Disruption in warehouses used to be more isolated events that were easier to predict and mitigate. Today, these challenges are becoming more frequent, complex and difficult to plan for or resolve.

Luther Webb is the vice-president of data science at Trew, a material handling automation solutions company. With more than 40 years of experience in warehouse operations, he remembers a time when disruptions such as weather and geopolitical events were fairly easy to predict, and companies knew how they would respond.

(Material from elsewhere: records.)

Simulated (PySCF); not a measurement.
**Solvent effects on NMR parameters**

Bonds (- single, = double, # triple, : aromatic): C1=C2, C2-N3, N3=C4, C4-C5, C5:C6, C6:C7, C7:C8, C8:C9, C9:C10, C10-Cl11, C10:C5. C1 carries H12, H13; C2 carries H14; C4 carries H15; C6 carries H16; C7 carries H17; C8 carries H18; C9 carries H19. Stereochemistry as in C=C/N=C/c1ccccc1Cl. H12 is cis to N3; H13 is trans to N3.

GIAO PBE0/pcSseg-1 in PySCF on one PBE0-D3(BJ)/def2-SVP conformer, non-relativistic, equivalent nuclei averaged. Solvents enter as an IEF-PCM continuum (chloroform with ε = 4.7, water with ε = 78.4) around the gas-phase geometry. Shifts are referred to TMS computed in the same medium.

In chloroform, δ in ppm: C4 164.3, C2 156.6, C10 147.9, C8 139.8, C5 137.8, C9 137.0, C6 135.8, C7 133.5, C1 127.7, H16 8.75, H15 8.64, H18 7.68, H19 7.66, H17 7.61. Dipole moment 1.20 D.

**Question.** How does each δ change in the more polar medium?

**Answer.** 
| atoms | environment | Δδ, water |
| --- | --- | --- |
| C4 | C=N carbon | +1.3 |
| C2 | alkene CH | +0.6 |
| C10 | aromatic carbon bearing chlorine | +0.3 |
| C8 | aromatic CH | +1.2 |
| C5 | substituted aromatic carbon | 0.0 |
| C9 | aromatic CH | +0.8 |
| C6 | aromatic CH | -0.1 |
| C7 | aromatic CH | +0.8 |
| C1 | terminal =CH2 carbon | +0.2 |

“In the present day, those uncertainties have become more frequent. They have become more unmeasurable, less predictable and more complex,” he said during a presentation at the Council of Supply Chain Management Professionals Edge conference in Maryland this past October. “In the future, these are not going to go away. What’s going to happen is instead of being linear, these disruptions, these problems that are going to affect our warehouses, will come in a more compound manner. They’re going to start stacking up on top of each other.”

To help overcome these compounding challenges, Webb said warehouse operations need to become more resilient. To achieve this, there must be a deliberately designed plan that follows a set of foundational principles, enabling warehouses to adapt to disruptions while continuing to maintain operations and cost efficiency.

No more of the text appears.